Are real mobs anything like the movies or shows?

Are real mobs anything like the movies or shows?

Other urls found in this thread:

imdb.com/title/tt2049116/
twitter.com/SFWRedditImages

Sopranos is very accurate. I can't vouch for the others though.

Goodfellas is an accurate depiction but The Godfather is not

And together with Sopranos: imdb.com/title/tt2049116/

Mario Puzzo made up most of the shit in Godfather but the Mafia was actually influenced by him and started imitating the movie.
Ad example the rank of the Consigliere became part of the mafia only after the movie.

No one was going around referring to the boss as the Godfather or kissing his ring either. This was another thing the Italians adopted from the Godfather.

Care to elaborate? Goodfellas was later (70s) while Godfather was based in early 50's.

In Godfather they show the mob as businessmen with a code of honour. Goodfellas shows the brutal reality.
This is partly because The Godfather was made at the height of the mobs power when even Hollywood had to play down their darker side due to fear. They weren't even alowed to say the word mafia.
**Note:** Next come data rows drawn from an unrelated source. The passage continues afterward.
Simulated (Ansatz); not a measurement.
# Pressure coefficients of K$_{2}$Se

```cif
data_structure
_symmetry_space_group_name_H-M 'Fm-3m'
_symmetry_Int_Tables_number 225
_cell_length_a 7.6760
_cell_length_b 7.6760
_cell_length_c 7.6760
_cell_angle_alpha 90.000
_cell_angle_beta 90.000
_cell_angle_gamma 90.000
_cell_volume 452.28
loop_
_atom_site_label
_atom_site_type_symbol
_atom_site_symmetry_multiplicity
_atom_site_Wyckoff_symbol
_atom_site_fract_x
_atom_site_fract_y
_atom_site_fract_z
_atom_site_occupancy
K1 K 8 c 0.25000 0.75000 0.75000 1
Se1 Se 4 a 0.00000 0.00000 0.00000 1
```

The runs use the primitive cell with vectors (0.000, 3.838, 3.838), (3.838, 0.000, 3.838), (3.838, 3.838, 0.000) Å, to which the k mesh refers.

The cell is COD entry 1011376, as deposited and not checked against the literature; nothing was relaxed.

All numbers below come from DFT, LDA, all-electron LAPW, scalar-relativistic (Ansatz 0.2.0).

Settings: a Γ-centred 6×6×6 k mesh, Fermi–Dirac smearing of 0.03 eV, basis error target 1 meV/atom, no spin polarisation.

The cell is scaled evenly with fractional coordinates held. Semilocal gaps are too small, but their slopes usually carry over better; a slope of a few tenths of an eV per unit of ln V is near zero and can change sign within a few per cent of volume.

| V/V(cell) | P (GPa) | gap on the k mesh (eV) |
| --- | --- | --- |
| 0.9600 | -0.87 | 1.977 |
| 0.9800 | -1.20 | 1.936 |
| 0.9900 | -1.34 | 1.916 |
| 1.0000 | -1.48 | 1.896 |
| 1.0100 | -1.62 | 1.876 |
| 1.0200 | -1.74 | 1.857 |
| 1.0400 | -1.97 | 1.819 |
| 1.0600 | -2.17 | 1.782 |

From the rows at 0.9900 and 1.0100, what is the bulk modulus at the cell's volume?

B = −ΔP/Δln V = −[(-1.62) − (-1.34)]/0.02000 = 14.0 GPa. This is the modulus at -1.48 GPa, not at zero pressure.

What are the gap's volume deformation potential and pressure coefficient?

not him, but the Godfather was heavily romanticized and a lot of flavor was added by Puzo. Goodfellas is based on the autobiography of a low level hood connected to a smaller crew of one of the smaller of the NY families. In a lot of ways it unglamorized all the stuff that Puzo highlighted, shined a dirty light onto the world of organized crime and the ideas about it people had in their heads.

The real life Henry Hill attested to Goodfella's accuracy.

I've read the book (wise guy) and Scorsese basically only changed a few names and left everything else alone.

Yeah but it only makes sense that the story from the perspective of a low level associate is going to be more brutal than the story from the top boss-level of the mob like in the Godfather.

When you heard Vito tell the guys who have someone 'do a thing', you know what it meant, but the story was about the top level of the mob.

Also to be fair, the ending where Michael kills the 5 bosses is brutal, so is the horse head and sonny's death. Arguable more brutal than Goodfellas.

>more brutal

Billy Batts might disagree with you there.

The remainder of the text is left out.